I’m working on an update to the Footbet Soccer Prediction WebApp to run the prediction from an API with Node Js which has proved faster (and fancier). An endeavor which has tried my patience to the very core while using exceljs.
I am moving away from running all prediction functions on client side to node js server. I had to also walk away from downloading multiple csv files from football-data.co.uk to just a few excel files with all data from different leagues squished into one file.
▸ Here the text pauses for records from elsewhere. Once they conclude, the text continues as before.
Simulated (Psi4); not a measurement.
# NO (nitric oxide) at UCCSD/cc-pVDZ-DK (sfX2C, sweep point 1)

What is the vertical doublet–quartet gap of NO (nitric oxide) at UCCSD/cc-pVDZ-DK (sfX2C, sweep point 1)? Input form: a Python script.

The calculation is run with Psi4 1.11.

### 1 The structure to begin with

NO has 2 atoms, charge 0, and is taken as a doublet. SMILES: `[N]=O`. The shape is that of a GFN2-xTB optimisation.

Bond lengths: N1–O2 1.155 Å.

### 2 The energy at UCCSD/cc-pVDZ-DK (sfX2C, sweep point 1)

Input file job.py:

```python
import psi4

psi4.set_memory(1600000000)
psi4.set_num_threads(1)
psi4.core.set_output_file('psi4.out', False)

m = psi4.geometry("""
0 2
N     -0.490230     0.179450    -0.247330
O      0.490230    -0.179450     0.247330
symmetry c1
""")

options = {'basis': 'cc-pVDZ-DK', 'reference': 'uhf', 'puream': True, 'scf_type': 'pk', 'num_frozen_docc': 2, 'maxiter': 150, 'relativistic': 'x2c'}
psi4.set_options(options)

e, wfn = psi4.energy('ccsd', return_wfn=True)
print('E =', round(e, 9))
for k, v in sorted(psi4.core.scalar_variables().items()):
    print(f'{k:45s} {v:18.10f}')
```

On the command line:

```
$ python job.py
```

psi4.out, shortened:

That’s where I ran into problems with pulling data from the files without bloating my final results with unnecessary fields that will never be used in the prediction.
So, what’s the problem?
The fields I was interested in from the excel files were Date, League(aka Div), HomeTeam, AwayTeam… blah blah blah you the gist. Thing is, the Excel files don’t have the same headers and in some files there were headers with different name but holding same data as other files. It’s a bit of a mess.
To understand the problem at hand, look at the screenshots below of the Excel documents I had to work with. The data is similar since I am mostly interested in goals scored, match outcome and odds at the beginning of the match.
The two files above present a unique opportunity to utilise the power of Exceljs – the Node Js package designed for such a situation. Problem is, going through the documentation for the herebefore mentioned package, there is no explicit explanation on how to fetch from a spreadsheet by headers.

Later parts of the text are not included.